Help plan the town’s future with mayor and council on Monday

Monday, May 30, is your chance to bring questions and concerns to the Town of Lake Cowichan's elected officials.

  • May. 23, 2011 2:00 p.m.

Monday, May 30, is your chance to bring questions and concerns to the Town of Lake Cowichan’s elected officials.

Although they’re always open to public feedback, and all committee and regular council meetings are open to the public and include a public question period at the end, the town’s twice-per-year public meetings provide a broader public forum for feedback.

For those uncomfortable with public speaking, sheets of paper will line the walls for people to write their feedback on various issues.

With these other meetings beginning at either 5 p.m. or 6 p.m., Monday’s 7 p.m. public meeting may also be more accessible to residents that work during the day.

In preparation for the upcoming public meeting, mayor and council have spent the past few weeks preparing a list of potential discussion points.

“We don’t want to run it,” councillor Franklin Hornbrook said, during a Tuesday, May 17, committee meeting, to council’s agreement. “They can bring up whatever they want to.”

The repaving of South Shore Road through the Town of Lake Cowichan will be one of the key public consultation items discussed during the meeting.

The re-paving of South Shore Road will take place some time in 2012, and will include a 2.4 kilometre stretch, from Berar Road to the Highway 18 intersection.

Rather than leave things as-is upon the re-paving of South Shore Road, mayor and council seem to be in agreement that additional improvements along the 2.4 kilometre stretch should take place.

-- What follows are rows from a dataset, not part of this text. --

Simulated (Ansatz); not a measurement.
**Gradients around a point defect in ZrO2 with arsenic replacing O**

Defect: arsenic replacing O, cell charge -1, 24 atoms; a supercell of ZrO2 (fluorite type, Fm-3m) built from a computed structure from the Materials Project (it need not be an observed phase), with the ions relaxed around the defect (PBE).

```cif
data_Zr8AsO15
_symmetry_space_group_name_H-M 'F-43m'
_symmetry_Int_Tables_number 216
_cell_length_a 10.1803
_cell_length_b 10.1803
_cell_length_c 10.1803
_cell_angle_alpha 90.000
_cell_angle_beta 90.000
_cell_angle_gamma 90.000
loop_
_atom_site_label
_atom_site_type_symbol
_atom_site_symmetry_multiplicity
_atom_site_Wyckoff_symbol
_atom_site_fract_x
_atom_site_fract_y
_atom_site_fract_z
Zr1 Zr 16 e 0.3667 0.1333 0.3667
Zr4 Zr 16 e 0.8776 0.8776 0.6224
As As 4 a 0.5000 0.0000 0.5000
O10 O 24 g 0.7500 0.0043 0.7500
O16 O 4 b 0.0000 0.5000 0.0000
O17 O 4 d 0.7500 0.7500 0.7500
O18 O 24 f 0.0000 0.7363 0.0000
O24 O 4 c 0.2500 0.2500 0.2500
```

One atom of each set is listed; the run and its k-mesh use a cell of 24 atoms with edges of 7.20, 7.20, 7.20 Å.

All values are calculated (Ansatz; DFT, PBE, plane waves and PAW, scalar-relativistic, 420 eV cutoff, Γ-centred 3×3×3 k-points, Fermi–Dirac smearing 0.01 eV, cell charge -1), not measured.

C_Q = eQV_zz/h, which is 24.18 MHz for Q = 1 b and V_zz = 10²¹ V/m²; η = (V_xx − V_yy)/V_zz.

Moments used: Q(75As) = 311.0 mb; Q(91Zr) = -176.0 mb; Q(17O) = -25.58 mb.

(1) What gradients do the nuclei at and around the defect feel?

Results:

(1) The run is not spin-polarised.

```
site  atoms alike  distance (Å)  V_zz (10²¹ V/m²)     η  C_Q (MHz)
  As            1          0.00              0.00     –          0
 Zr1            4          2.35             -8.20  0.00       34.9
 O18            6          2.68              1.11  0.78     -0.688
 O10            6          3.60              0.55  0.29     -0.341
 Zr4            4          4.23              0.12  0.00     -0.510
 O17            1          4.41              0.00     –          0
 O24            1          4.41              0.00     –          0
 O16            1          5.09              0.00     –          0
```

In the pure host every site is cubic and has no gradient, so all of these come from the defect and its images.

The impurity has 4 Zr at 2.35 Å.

“Do you want South Shore Road to look the same as it does now? If we want some changes, that part will have a cost… This is our opportunity to make these changes now,” Mayor Ross Forrest said, during a February budget discussion.

The Ministry of Transportation is paying for the road work, while anything else, including things like sidewalks and trees, are up to the Town of Lake Cowichan.

A traffic control device at the South Shore Road/North Shore Road intersection – possibly a roundabout – is another such item to be discussed, in relation to South Shore Road upgrades.

The Pacific Marine Circle Route, and the many tourism opportunities connected to it, will be discussed. Mayor and council have been meeting with stakeholders from around the circle route in order to get moving on some ideas.

The recycling issue at the Lake Cowichan Post Office will be discussed.

Canada Post has recently decided to remove recycling receptacles from its post offices. In response, the Town of Lake Cowichan’s elected officials have removed the garbage can from outside the Post Office, so as to prevent people from throwing out recyclables.

Recycling is a public educational component of the meeting.

Mayor and council will update the public as to what’s going on with the Neighbourhood of Learning project. Consultant Susan Plester has finished her months-long project of talking to Cowichan Lake area residents as to what they’d like involved with a new elementary school in Lake Cowichan, and the results are currently being looked over.

The school is tentatively to be located at the old AB Greenwell Elementary School site in Lake Cowichan.

The other half of a $24,000 Neighbourhood of Learning grant the town received last year is currently being used toward Lake Cowichan Secondary School greenhouse upgrades, and the creation of a community garden area.

The idea of revitalization tax exemptions will be explained by mayor and council.

Revitalization tax exemptions are, in a nutshell, freezing property taxes for a period of time in order to kill financial penalties levied against people for making improvements to their buildings.

Mayor and council’s ongoing efforts to educate the public as to the importance of composting will continue, during the public meeting. With the town’s garbage collection budget running at a budgeted deficit every year, people composting, and therefore lowering the costs associated with tipping fees, would help balance things.

CVRD manager of Public Safety Sybille Sanderson will speak to emergency preparedness, during the public meeting.

Having made 100 presentations so far this year, including ones at a Youbou public meeting and a Town of Lake Cowichan’s Tuesday, May 18 committee meeting, she’s striving to make sure people prepare themselves for an emergency situation, such as an earthquake, forest fire, or anything else that may befall the area.

The public meeting will begin at 7 p.m. at the Upper Centennial Hall, Monday, May 30.